So the past two days were near miserable for many reasons but today had a completely different feel to it. I've been waking up before my alarm all week (maybe I adjusted to EST while on the East Coast the past two weeks) and have spent that time in prayer and reading to slowly center my day in the Lord. I have to confess this is a practice that I have always desired but have never made any effort to maintain. So today I went from waking up slowly in prayer and reading (while cooking sticky rice) to going up to school to sit around in the lounge and reading for another hour about spiritual warfare. After that with was 45 minutes of intimate prayer time with 5 of my closest peer in the ICS program. Then we went to the spiritual conflicts class. After that two of these friends pulled me aside to lay hands on me and pray over me. Why all this prayer today? God has definitely been speaking to me.
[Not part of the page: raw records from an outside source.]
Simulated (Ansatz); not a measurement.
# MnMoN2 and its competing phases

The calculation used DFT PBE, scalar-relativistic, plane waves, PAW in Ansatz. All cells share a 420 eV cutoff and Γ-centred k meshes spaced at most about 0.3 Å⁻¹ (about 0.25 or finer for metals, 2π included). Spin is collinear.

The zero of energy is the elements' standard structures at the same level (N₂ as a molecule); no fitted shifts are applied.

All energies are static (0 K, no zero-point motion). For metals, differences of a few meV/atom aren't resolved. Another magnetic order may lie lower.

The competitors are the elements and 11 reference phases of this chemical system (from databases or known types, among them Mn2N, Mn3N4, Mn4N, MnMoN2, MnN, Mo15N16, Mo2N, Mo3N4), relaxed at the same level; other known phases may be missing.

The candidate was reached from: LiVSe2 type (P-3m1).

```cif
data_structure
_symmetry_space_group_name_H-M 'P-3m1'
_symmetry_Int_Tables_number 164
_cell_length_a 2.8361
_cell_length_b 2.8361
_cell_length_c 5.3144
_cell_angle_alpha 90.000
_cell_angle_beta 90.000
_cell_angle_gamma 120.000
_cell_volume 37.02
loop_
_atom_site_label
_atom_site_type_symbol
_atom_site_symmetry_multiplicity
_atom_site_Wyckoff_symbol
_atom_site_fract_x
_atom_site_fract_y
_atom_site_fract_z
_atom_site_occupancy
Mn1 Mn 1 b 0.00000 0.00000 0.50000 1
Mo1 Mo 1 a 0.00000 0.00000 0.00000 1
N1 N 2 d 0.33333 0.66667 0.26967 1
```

I've been pouring my thoughts into studying about folks like Francis and Claire, Patrick and Brigid, and the lives of other dedicated preacher/missionary/servant types that had a special calling to the poorest of the poor. Jesus was born amongst the poorest through the detestable unwed teenage child. His friends were smelly fishers, disgusting leapers, and worthless disabled. (these adjectives are not my opinion but the common perception of people by the general society at the time)
So I'm praying. I'm about to go to work. It is a place where I can relax and shut down on what I'm doing to enter the routine of the task all the while process these things that are weighing heavy on my heart.
Please join me in prayer at this time. I'm confused. I am broken and being made more and more aware of this all the time. I'm not okay and you're not okay so what are we going to do about it?
Oh but I don't want to end on a sad note, today I rejoice in the grace we have. I rejoice that there are options for us. I rejoice that I'm here in Wheaton surrounded but information from people, books, experiences that keep drawing me nearer and nearer to the Lord. Now I hunger and thirst for a season in life where I will no longer feel pressured to find meaning through studies and find fullness in life in living as the least, as only a servant, and rejoicing in that lowly position. Praise God!